Oireachtas Joint and Select Committees

Tuesday, 8 April 2014

Joint Oireachtas Committee on Jobs, Enterprise and Innovation

Investment Commitments to SME Sector: National Treasury Management Agency

2:15 pm

Mr. Eugene O'Callaghan:

Deputy Lawlor's first point related to the balance sheet. The National Pensions Reserve Fund or the Ireland Strategic Investment Fund, is a commercial investor and expects to make a return from all of its investments. The EUROSTAT treatment is off-balance sheet. There is no spending or depletion of State resources arising from the activities of the NPRF or the ISIF. Our activities up to now have been and will continue to be off-balance sheet in a sense that there is no increase to the deficit or the national debt arising from our activities. One of the proposed clauses in the new legislation that is currently being drafted is specifically to make that point, that we should endeavour to structure the activities so that they would not have a detrimental effect on the State's finances.

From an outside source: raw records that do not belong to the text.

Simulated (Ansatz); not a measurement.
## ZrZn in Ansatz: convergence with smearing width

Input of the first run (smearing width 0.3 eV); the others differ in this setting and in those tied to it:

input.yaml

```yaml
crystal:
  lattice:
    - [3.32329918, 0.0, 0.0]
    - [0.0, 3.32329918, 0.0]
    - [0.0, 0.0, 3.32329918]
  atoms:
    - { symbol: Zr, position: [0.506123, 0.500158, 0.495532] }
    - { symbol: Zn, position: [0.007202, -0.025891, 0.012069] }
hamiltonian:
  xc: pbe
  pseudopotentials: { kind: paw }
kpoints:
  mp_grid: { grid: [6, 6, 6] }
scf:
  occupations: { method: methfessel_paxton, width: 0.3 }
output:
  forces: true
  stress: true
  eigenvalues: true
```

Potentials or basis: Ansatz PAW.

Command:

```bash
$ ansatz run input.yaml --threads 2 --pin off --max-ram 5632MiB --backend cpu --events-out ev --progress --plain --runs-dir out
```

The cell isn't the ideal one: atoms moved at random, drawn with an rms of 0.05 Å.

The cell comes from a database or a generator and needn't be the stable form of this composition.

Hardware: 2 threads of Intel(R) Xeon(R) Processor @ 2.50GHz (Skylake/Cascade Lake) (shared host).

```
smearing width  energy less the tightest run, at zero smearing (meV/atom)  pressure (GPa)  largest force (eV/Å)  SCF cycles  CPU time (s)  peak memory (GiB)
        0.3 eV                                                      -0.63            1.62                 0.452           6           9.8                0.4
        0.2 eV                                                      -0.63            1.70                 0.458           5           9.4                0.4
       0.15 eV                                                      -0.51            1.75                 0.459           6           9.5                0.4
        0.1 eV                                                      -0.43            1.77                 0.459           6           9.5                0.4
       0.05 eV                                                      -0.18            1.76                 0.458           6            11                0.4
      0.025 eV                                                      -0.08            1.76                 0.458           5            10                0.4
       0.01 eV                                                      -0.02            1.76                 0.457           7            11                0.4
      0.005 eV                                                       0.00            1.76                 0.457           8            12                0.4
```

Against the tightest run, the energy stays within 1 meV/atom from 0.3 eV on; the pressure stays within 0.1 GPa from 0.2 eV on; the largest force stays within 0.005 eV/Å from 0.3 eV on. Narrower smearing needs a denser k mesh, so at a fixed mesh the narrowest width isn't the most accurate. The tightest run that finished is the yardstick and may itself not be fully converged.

That point links with the Deputy's second question on PPP projects. The PPP projects are off-balance sheet and they do not add to the Government debt, purely because there must be more than 50% of private sector involvement in PPP projects in order for them to qualify as a PPP. Government or Government entities can only contribute up to 50% of the value of PPP projects, the other 50% must come from private sources. There is a genuine sharing of risk between the private sector and the public sector and EUROSTAT is happy because these are well developed rules that EUROSTAT oversees in terms of its auditing of Government accounting.

What that means is that for any PPPs in which the ISIF might be involved, its investment would need to be less than 50% of the total value and the remainder of the balance of more than 50% would need to come from third parties. Should there be any financing gaps in the financing of PPP projects or proposed PPP projects that would meet the cost-benefit criteria the Deputy has described, we would be ready and willing to participate in the projects in order to help bridge those gaps and allow the transactions to happen. We have done this in the case of a couple of PPPs. There was a schools bundle project in late 2012 and the N11 project, which was signed in the second quarter of 2013, in which the NPRF was involved in making a contribution as part of the overall transaction structure which enabled those projects to happen, and without us those projects would not have happened. We participated on a commercial basis to enable that to happen. That was all positive.

Where we see the bigger opportunity in the PPP market going forward is possibly more in the smaller PPPs rather than the larger ones. The larger PPPs typically have large international contractors and their large international financiers who are only interested in playing if they can write large cheques in particular projects. The larger ones and the one I have described that is closing shortly is a larger roads project where our money was not needed, but we would certainly see potential under the Government's stimulus package programme where there is a programme of PPP projects. Certainly, on the smaller to medium-sized projects there is every possibility that there will be financing gaps in those and we would certainly be very interested in participating in the projects where such gaps might exist.